D-Day, 6 June 1944, the turning point of the Second World War, was a victory of arms, a heroic feat of military strategy and raw courage. But it was also a triumph for a different kind of skill: it was an astonishing feat of paperwork.
Operation Fortitude, which protected and enabled the invasion, and the Double Cross system, which specialized in turning German spies into double agents, deceived the Nazis into believing that the Allies would attack at Calais and Norway rather than Normandy. It was the most sophisticated and successful deception operation ever carried out, ensuring that Hitler kept an entire army awaiting a fake invasion, saving thousands of lives, and securing an Allied victory at the most critical juncture in the war.
The Double Cross system depended on a filing and archive system that was vast, complex and meticulous. It is not too much to say that without the extraordinary record-keeping system devised by the spy-runners, the great D-Day deception might have failed, and the history of the 20th century would have been very different.

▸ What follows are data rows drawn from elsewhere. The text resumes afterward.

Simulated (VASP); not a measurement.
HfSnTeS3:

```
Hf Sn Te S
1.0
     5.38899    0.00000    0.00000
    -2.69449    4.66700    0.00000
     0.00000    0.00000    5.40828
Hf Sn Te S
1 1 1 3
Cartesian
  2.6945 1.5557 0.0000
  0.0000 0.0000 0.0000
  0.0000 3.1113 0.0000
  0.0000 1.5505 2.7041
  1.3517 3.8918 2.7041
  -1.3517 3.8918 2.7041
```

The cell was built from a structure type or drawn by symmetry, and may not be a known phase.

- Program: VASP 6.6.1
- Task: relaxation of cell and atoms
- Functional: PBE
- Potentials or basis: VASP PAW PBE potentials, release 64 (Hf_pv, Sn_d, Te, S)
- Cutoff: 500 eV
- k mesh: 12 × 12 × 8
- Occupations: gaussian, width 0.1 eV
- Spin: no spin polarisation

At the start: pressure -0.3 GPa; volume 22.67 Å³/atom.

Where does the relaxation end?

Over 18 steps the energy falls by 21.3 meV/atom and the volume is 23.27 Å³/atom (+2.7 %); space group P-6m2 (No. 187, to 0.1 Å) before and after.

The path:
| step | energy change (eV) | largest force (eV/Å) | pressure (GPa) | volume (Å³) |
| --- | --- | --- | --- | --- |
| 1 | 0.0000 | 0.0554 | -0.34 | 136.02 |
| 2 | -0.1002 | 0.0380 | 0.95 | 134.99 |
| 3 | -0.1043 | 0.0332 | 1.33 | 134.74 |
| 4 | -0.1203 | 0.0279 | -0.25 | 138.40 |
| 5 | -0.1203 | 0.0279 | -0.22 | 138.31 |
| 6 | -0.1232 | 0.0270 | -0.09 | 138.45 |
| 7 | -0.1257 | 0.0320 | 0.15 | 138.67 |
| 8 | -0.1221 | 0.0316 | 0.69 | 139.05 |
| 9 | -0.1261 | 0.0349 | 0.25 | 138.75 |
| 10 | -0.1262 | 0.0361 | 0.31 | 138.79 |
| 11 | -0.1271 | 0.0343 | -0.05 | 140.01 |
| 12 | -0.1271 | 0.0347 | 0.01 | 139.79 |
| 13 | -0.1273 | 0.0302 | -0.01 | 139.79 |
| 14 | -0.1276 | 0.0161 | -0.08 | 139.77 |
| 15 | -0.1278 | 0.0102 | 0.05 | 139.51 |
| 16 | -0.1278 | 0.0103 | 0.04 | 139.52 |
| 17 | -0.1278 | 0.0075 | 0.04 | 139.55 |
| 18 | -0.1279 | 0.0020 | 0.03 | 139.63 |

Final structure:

The great British talent for keeping and maintaining records played a vital, but largely unacknowledged role in winning the Second World War. Most of the wartime files relating to the Double Cross deception, once top secret, have now been released to The National Archives. That material has formed the evidential basis for my last three books: Agent Zigzag, Operation Mincemeat and Double Cross. Each of these books tells a story extracted from the wartime files. Indeed, without this huge trove of documents, these books could not have been written.
It was only when I began to dig into the archives that I realised the staggering amount of paperwork generated by wartime espionage, the running of agents and double agents. John Masterman, chairman of the Twenty Committee (so called because 20 in Roman numerals, XX, forms a double cross) observed: ‘only a well-kept record can save the agent from blunders which may blow him, or inconsistencies which may create suspicion’. The agent files of MI5 grew to a ‘truly formidable size’, each one indexed and cross-referenced. Each case officer had his or her own secretary just to keep track. Masterman again: ‘The messages of any one agent had to be consistent with the messages sent by him at an earlier date and not inconsistent with the messages of other agents.’ They also had to keep track of the enemy. By the middle of the war MI5 had compiled a virtual Who’s Who of German spying, running to 20 volumes. The case of the double agent ‘Garbo’ alone generated some 21 files, more than a million pieces of paper
For a writer, such rich source material is a joy. The experience of spending so many months in the archives not only allowed me to immerse myself in the wartime world of espionage, but left me with renewed respect for the very British talent for record keeping and preservation. The Germans, with all their reputation for efficiency, had nothing to match it. The great D-Day battle was won on the beaches of Normandy, but also on paper, in files that were carefully maintained, and then preserved for all time. The release of these files to The National Archives represents an extraordinary sea-change in attitudes towards official secrecy. Until a few years ago these organisations did not, officially, exist.
These were documents written by people who never expected them to be made public. This gives them a very particular quality. They are honest in a way that many official government records are not – most officials, knowing their work will one day be scrutinised outside, seek to frame the record in some way, and even to distort it. The spies and spy-masters in these stories do not. When it goes wrong, they make no attempt to cover it up. To read these documents is to eavesdrop on a secret world.
The National Archives is the guardian of this crucially important heritage that is only now, more than 70 years later, coming to light.
As a final testament to British record-keeping, I will quote the words of another spy. In 1977, Kim Philby gave a lecture to the KGB, in which he advised Russian spies to try to penetrate MI5, first and foremost, because of what he called its ‘immeasurably superior filing system.’ Philby knew that paper is power. From the greatest spy of all time, that is a sort of backhanded compliment to great British archival tradition.
We fought them on the beaches, we fought them on the landing grounds, in the fields and in the streets. But we also fought them among the filing cabinets, and won.